Skip to content

sdlf-foundations

Note

sdlf-foundations is defined in the sdlf-foundations folder of the SDLF repository.

Infrastructure

SDLF Foundations

sdlf-foundations contains, as the name implies, foundational resources of a data lake. Data in a data lake can be broadly categorized across three distinct layers, with dedicated buckets:

  • Raw: All data ingested from various data sources into the data lake lands in the raw bucket, in their original data format (raw). This can include structured, semi-structured, and unstructured data objects such as databases, backups, archives, JSON, CSV, XML, text files, or images.
  • Stage: After raw data have been transformed or normalized through data pipelines, it is stored in a staging bucket (also called transformed). In this stage, data can be transformed into columnar data formats such as Apache Parquet and Apache ORC. These formats can be used by Amazon Athena.
  • Analytics: Transformed data can be further enriched by blending other datasets to provide additional insights. This layer typically contains S3 objects which are optimized for analytics, reporting using Amazon Athena, Amazon Redshift Spectrum, and loading into massively-parallel processing data warehouses such as Amazon Redshift.

An important building block of a data lake on AWS is AWS Lake Formation. It allows managing fine-grained data access permissions and share data. sdlf-foundations enables Lake Formation and register the previous buckets so that they can be managed through it.

Warning

In an existing environment where IAM and resource policies are used extensively to manage permissions, or Lake Formation already has data lake administrators defined, sdlf-foundations can have unintended consequences. Please review the official documentation on Lake Formation settings.

In addition to the above, sdlf-foundations creates three more buckets useful for data operations:

  • Artifacts to store artifacts such as Glue job scripts and Lambda function source files.
  • Athena to hold Athena query results.
  • Logs for S3 access logs to the other buckets. It can also be used as a target for other types of logs produced by data pipelines if needed.
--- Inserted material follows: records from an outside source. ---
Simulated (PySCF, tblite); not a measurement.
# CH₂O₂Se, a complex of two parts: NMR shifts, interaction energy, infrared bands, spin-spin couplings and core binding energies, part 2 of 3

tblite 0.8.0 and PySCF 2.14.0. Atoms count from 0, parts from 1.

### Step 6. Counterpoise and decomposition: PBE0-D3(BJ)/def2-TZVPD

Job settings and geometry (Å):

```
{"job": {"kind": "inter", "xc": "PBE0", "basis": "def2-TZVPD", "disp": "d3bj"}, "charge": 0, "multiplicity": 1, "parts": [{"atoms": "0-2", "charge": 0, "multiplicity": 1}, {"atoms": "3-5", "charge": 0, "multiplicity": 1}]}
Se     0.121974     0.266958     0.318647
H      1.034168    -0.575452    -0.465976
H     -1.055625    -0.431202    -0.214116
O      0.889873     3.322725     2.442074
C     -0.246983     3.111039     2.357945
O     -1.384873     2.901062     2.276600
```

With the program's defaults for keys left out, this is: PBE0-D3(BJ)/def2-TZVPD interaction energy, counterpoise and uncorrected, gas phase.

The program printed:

Everything is encrypted using SSE-KMS with S3 Bucket Keys.

sdlf-foundations also puts in place a number of DynamoDB tables:

Table Description SSM Parameter
octagon-ObjectMetadata-{environment}{customSuffix} Metadata for all objects in the data lake raw & stage buckets (populated by sdlf-catalog) /SDLF2/Dynamo/ObjectCatalog
octagon-Datasets-{environment}{customSuffix} Metadata for all user-defined datasets (populated by sdlf-dataset) /SDLF2/Dynamo/TransformMapping, /SDLF2/Dynamo/Datasets
octagon-Artifacts-{environment}{customSuffix} Metadata for all artifacts (currently empty, soon populated by sdlf-cicd)
octagon-Metrics-{environment}{customSuffix} User-provided data pipeline metrics
octagon-Configuration-{environment}{customSuffix} User-provided key-value configurations
octagon-Teams-{environment}{customSuffix} Metadata for all data teams and notification topics (populated by sdlf-team) /SDLF2/Dynamo/TeamMetadata
octagon-Pipelines-{environment}{customSuffix} Metadata for all data pipeline stages (populated by sdlf-team) /SDLF2/Dynamo/Pipelines
octagon-Events-{environment}{customSuffix} Logging (unused)
octagon-PipelineExecutionHistory-{environment}{customSuffix} Track pipeline execution progress and history (populated by sdlf-stageA, sdlf-stageB)
octagon-DataSchemas-{environment}{customSuffix} Structure of all datasets (populated by sdlf-replicate, based on Glue catalog) /SDLF2/Dynamo/DataSchemas
octagon-Manifests-{environment}{customSuffix} Track manifests and files for manifest-file-based processing /SDLF2/Dynamo/Manifests

The sdlf-catalog{customSuffix} Lambda function is used to populate octagon-ObjectMetadata automatically whenever a new object is uploaded or deleted from the raw and stage buckets. The sdlf-replicate{customSuffix} Lambda function copies the schema of any new Glue database or Glue database whose schema is updated.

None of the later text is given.